Europe and the United States are roughly comparable in every dimension except military force. The United States, its military spending now exceeds substantially that of the rest of the world combined, and nothing is even close.

The North East Asia is probably the most dynamic economic region in the world; China, Japan, North and South Korea. It has amassed enormous financial resources. In fact, Japan and China, and to some extent the oil producers, have been sustaining the U.S. economy. How long they will do it is unclear.

There’s plenty of violence all over the world, with the most extreme regions are the Middle East region, mainly because that’s the major energy sources of energy for the world. The U.S. invasion of Iraq is the central part of it, but not the only one. And it’s a very volatile area. There could be a confrontation between the U.S. and Iran, a U.S. attack on Iran, which one well known British military historian, Correlli Barnett, said that it would be world III. And he could be right.

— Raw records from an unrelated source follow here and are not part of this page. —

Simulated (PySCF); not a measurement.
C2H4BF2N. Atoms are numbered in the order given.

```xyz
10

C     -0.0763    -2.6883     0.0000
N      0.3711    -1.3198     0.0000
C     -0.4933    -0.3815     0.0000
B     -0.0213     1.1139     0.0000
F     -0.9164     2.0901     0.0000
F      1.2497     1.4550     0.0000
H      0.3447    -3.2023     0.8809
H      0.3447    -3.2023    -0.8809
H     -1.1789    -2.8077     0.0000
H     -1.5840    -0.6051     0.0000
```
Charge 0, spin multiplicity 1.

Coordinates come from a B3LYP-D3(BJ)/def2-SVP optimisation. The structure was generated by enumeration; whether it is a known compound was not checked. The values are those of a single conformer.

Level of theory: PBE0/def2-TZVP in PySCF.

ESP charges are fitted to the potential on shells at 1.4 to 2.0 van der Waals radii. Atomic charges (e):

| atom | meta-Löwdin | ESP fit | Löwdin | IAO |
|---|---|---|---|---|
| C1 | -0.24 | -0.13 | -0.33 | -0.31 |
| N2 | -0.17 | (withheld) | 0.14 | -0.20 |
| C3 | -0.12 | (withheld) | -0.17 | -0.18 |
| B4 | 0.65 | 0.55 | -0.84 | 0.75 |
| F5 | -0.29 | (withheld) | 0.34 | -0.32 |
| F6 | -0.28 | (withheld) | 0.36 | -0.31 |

There are other tendencies developing. South America, as you mentioned, is actually for the first time in its history since the Spanish invasion, is making significant moves towards integration. The society, countries have been very separate from one another. They have been ruled by tiny, wealthy, mostly Europeanized elites, related to the imperial societies, not to one another. And they are moving towards a degree of integration, its independence.

They are also beginning slowly to tackle some of their immense internal problems. There is a huge inequality. In fact some of the most exciting democratic experiments, may be the most exciting, are taking place right there, especially in Bolivia where the indigenous majority of the population has, for the first time, entered the political arena in a serious way, elected their own candidate from their own ranks. It’s leading to a possible threat of cessation by the white Europeanized elite, which has always around the country and has most of the resources. And there is plenty of sources of conflict there. An important development, in many ways the most exciting area of the world, I think.

There is the Bank of the South, which is broadly supported, could be an alternative development fund, just as the Asian Development Bank could be.

What happens in China and India will be no doubt be of enormous significance. They do have high growth rates. A lot of people have been taken out of poverty. It should be recalled that they have succeeded in doing this largely by violating the rules of game that the western powers have attempted to establish. That’s no surprise the economic historians, because it’s the way the developed countries got rich themselves. But they are now significant players around the world scene. Particularly China.

However, with extraordinary internal problems. Hundreds of millions of people either destitute or in serious economic problems, enormous ecological problems.

India which has developed significantly, starting in the 1980s, but particularly in the last 15 years, still ranks about 125th or so in the United Nation’s Human Development Index, has seen enormous poverty and destitution. But they have tremendous internal problems to deal with. They are nowhere near the level of the rich developed western European, North American countries. But shifting power in the world seems doubtless.

China happens to be the center of a developing strategic system. The Shanghai Corporation Organization, which is based in China, includes Russia with its quite enormous energy resources. India, Pakistan and Iran are associated, admitted observers. The central Asian states are part of it. The United States has sought observer status, but has been rejected. The organization has called on the U.S. to leave Central Asia and other regions. And this is slowly emerging power block that some regard as potentially a counterpart NATO, with substantial internal resources, Russian particularly, but if Iran joins in, even more. And they’re reaching out even towards Saudi Arabia, which is the jewel in the crown, as far as energy resources are concerned. So doubtless a source of enormous concern to the United States, which is trying pretty desperately to set up a Sunni counterforce and to somehow control Iraq, which has turned to total catastrophe. These are some, not all, of the major live issues on the global scene.